How Jim Koch Started Boston Beer Company

From Guy Raz at the How I Built This podcast:

I listened to this podcast today and came away with lots of notes. It features Jim Koch, the founder of Boston Beer Company. Their flagship beer is Samuel Adams Boston Lager. My notes are below:

His dad had been a brewmaster since 1948, as had the previous four generations of Kochs before that. Jim started his company in 1984. His dad told him brewing was a miserable way to make a living.

He learned after college you don’t need to earn that much money if you really enjoy what you’re doing.

He worked as a consultant for a bit after leaving college and the businesses that fascinated him were the outliers. The outliers are where you learn the most. They are the niche businesses that find a market they can tap into. The beer example that fit this outlier philosophy for Jim was Anchor Steam out of San Francisco. That told him it could be possible to be a craft brewer.

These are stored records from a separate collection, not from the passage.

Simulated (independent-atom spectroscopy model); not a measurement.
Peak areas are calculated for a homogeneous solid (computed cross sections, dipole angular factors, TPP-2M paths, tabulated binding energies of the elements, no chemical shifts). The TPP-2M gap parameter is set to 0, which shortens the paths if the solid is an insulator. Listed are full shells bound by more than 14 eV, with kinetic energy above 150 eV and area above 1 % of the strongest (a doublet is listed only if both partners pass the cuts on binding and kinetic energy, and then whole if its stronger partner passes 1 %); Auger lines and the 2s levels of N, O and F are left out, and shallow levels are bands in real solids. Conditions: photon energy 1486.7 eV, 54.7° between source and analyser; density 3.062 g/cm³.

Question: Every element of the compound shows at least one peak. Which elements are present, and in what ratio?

There is a difference between something that is scary and something that is dangerous. Some are one but not the other, and vice versa. Scary but not dangerous: Repelling backwards off a cliff is scary, but a rope that could hold a car secures you. Dangerous but not scary: walking at a 35-degree angle across a snowfield on a beautiful sunny day in May. It seems pleasant but those are conditions ripe for an avalanche. For Jim, staying at his consulting firm: dangerous but not scary. The danger was continuing to do something that did not fulfill him, and then reaching 65 years old and realizing he wasted his life. That is risk in his mind.

Jim’s differentiator with his beer business was he would not be competing directly with Bud, Miller or Coors. In addition, he knew the beers people considered the best in the world (Beck’s, Heineken, etc.) were not the best beers in the world either. He could create a better flavor structure for a beer and it would be fresher for US consumers than the more stale beer being shipped from overseas.

First thing he had to do: find the best brewmaster in America to help him. The man he found combined practical experience with scientific know-how. He turned Jim’s offer down at first, knowing Jim could not pay him enough. He got him on board by giving him 2% of the company.

They knew there were breweries out there already, so they would rent that space, brew their beer, and package it. They did this for several years before getting a brewery of their own. They did not have an office or a telephone starting out.

His calculus: am I spending money on something that will make the beer better? If not, do not spend it.

He got the first recipe right after tweaking it for several months.

His father told him that starting a business is lonely and to look for a partner to work with. He wanted to find someone that had the skills he did not have, and he realized he already had that person in his 23-year old secretary, Rhonda. She had no college degree but could do everything he could not.

All five beer distributors in Boston turned him down the first time he went to them. They only wanted light beers. They also scoffed at the lack of professionalism of his operation: no marketing plan, no advertising budget (because they had no money), and only two employees.

The only way he got business was putting 7 cold beer bottles in his briefcase with 2 cool packs and cold calling bar after bar serving samples to try and convince owners to pick up his beer. He had never sold anything in his life prior to that. The key to getting trial from bar managers was 1) the beer was already cold, and 2) after quickly opening one, it needed to be consumed by someone. That got managers to try the beer on the spot before they could kick Jim out.

Launched in 1985. 6 weeks after Sam Adams came out, it got named the best beer in America at the Great American Beer Festival.

They were profitable from the first full month. It was the ultimate lean startup. Did all their phone calls from pay phones. Had no office.

There were only two things he knew they needed to do: 1) make great beer consistently, and 2) work their butts off to sell it.

Initially he grew it one bar at a time with a rejection rate from bars of 95% (1 new account for every 20 calls). Being named best beer in the country gave a jolt to demand.

His goal at the start was $1 million in sales within 5 years. Instead, it took him 5 months.

He realized early on that the potential of this was a lot larger than he originally thought. He knew they were climbing a mountain, and nobody climbs a mountain to get to the middle. If they were going to do this, they were going to climb it to get to the top. The top for him was to become the largest, most respected of the high-end beers in the United States. That could be a 30 or 50-year journey. He still does not believe they are there.

If you are right about something important, push it. He did this when he attacked the import beer brands in the 1990s for not being as high quality as drinkers perceived.

They have 1,400 employees today at an average W-2 compensation of $70,000 per year. He is proud to be supplying good jobs.

He admits a lot of it was luck. A lot of things didn’t go wrong that could have.

He never imagined the success they would have and that there would be 4,500 craft brewers in the country today. The United States has gone from the laughingstock of the beer world thirty years ago to being the best in the world today.